11 REASONS NOT TO STUMBLE UPON TEFL
Continuing my public-spirited series of Free TEFL Tips, here is a little list I tossed off last night when none of my students turned up. (Don't worry, I've learned not to take it personally.)
This list is totally personal and does not represent the opinions of any person, real or fictional, except myself.

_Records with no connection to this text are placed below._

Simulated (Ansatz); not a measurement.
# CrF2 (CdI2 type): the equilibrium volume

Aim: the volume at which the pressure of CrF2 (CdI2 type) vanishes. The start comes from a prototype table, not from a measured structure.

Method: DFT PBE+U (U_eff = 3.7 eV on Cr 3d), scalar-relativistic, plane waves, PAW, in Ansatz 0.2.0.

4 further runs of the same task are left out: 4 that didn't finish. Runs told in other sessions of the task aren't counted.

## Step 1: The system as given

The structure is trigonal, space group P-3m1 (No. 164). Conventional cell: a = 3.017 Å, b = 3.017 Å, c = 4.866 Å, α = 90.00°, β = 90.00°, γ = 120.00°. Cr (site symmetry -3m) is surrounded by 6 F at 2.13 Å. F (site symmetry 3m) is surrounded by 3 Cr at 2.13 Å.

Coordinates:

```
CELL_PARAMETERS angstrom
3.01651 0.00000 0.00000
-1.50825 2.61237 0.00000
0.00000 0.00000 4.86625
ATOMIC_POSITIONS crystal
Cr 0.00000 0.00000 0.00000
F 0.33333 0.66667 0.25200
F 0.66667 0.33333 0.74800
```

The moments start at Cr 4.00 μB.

11 REASONS NOT TO STUMBLE UPON TEFL (IN NO PARTICULAR ORDER):
- You will receive a starting salary well below that of fellow undergraduates and it will remain largely unchanged for the rest of the century. Your Gran's earnings will easily outpace your own;
- You will be expected to be witty, bouncy and enthusiastic at all times, even if your house has just been repossessed or a favourite pet maimed in a freak glass blowing accident;
- You will start seeing caravaning as an economic holidaying alternative;
- You will find yourself joining calls for more bicycle lanes;
- You will be expected to relentlessly suffer gibbering incognates very gladly indeed;
- You will be expected to ditch all opinions that may be construed as individual or offensive to the arms dealers and/or corporate fanatics you are tutoring;
- To have any chance of professional progress, you will be expected to fork out large sums of your hard-earned salary on cash cow qualifications that few seem to pass first time;
- You will escape to foreign climes only to find that, while, if you're lucky, you're marginally better off financially, the job is exactly the same, only with all the complications that come from living abroad;
- Every time you take a day off sick, an effigy of you will be burned by both the teacher who had to replace you and/or the Director of Studies/school owner, who will feel vindicated in their belief that you are a recovering alcoholic who has plunged from the wagon;
- You will develop a passion for overwhelmingly desirable and impossibly complicated foreigners, and pine away into an emotional sack thing when they inevitably leave you for somebody real;
- You will spend your days feeling like a hamster on a wheel. A hamster on a wheel of a heavy goods vehicle.
Before I am accused of negativity, I shall soon be scraping together a list of reasons to suck TEFL and see.
11 Comments:
Ouch, again. I'm convinced that some managable form of insanity is the only way to survive such employments. Being a fruitcake gives one mystique and makes one somehow impervious to the inevitable illogicalities of ones function.
I remain curious to hear how you sell the positive side of TEFL, but I'm glad you're going to try.
I added two more to the list on my blog.
I must say it's number nine which is getting me at the moment - not only do I receive a joke like wage, but I can't even take a day off.
I asked for some days off so I could work for the government on a polling place test this week. Work finally confirmed they could give me the days of on Friday afternoon - now the govt probably doesn't want me because I've been saying maybe...er maybe.
SCREAM
One way of getting back is to teach your students some infra dig accent, like Brummie or Carlisle. This way people would know they were idiots without having to wait for them to say much. You'd be doing everyone a favour.
The more I think about it, it's Number 6 that's worries me most: I'd naively thought one could pretend to oneself that one was teaching future Joseph Conrads and Vladimir Nabokovs.
All wiser comments/suggestions than what I am capable of producing innit.
That number three gets me, it does. Caravanning is the ONLY way to holiday, I reckon! The kids like it, and the wife doesn't mind being cooped up in a tin can for a fortnight or two. Beats slumming it in a B&B anytime!!
No good boyo - 'Carlisle' is not an accent. Cumbrian is.
Just saying.
Tefl Tradesman - reminds me of Ricky Gervais' comments on caravanning on Room 101 - childhood memories of waking up hearing his gran relieving herself into a bucket...
That list could well be enscribed on my gravestone.
I disagree with number 1...Particularly if you're teaching here in Spain.
Not only with you remain at your starting wage but when you take into account inflation, 5 years later you will see yourself collecting cigarette butts off of street corners just to make it to the end of the month.